Australia and China have penned a series of bilateral deals aimed at driving trade and tourism.
During the recent visit of China’s President Xi Jinping to Australia, the two countries penned new agreements covering a range of areas, including visa regulations and air services.
Under the China Free Trade Agreement, the Australian government will grant visas for up to 5,000 business and leisure travellers annually, while a further 1,800 skilled Chinese workers, including chefs and Mandarin language tutors, will be eligible to apply for work visas.
And Qantas has penned a new joint venture with China Eastern Airlines, which is expected to open up new air routes between Australia and China.
Commencing in mid-2015, the five-year deal will see Qantas and China Eastern coordinate their schedules, while Qantas will co-locate with China Eastern at Shanghai’s Pudong International Airport, reducing transfer times for onward flight connections. The airlines said they also plan to open up new routes, including services from Brisbane and Perth to Shanghai.

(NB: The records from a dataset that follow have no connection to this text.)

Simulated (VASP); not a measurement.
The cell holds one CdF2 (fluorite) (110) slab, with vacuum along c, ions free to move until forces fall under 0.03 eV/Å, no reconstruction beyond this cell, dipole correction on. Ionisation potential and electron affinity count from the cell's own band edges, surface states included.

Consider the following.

“Coordination means the opportunity to improve schedules and connection times, and to deliver improved products such as a joint lounge and streamlined check-in facilities in Shanghai. It will be a win for our customers and, by making it easier for Chinese travellers to visit Australia, a win for trade and tourism,” said Qantas’ group CEO, Alan Joyce.
Referring to the visa agreement, Carol Giuseppi, acting CEO of Tourism Accommodation Australia (TAA), said the move would help the Australian hotel industry.
“Australia is undergoing the largest expansion of its hotel sector in over 20 years, with new hotel developments across the country, so it will be beneficial to have access to a pool of labour to work in both existing and new hotels,” said Ms Giuseppi.
“Their availability will come at a time of record growth in Chinese inbound travel and will cater for the many hotel groups seeking Mandarin-speaking staff. The allocation of more ‘457’ visas to chefs will particularly address a shortage of skilled labour in hotel F&B operations.”
The move will also come as a boost to Tourism Australia’s ‘Tourism 2020’ strategy, which is focusing on driving tourism revenues from emerging markets like China. Chinese visitors contributed AU$4.8 billion (US$4.2bn) in tourism revenues to the Australian economy in 2013. But by 2020, the country expects this to surge to between AU$7.4bn and AU$9bn.
China is now Australia’s largest two-way trading partner in terms of goods and services.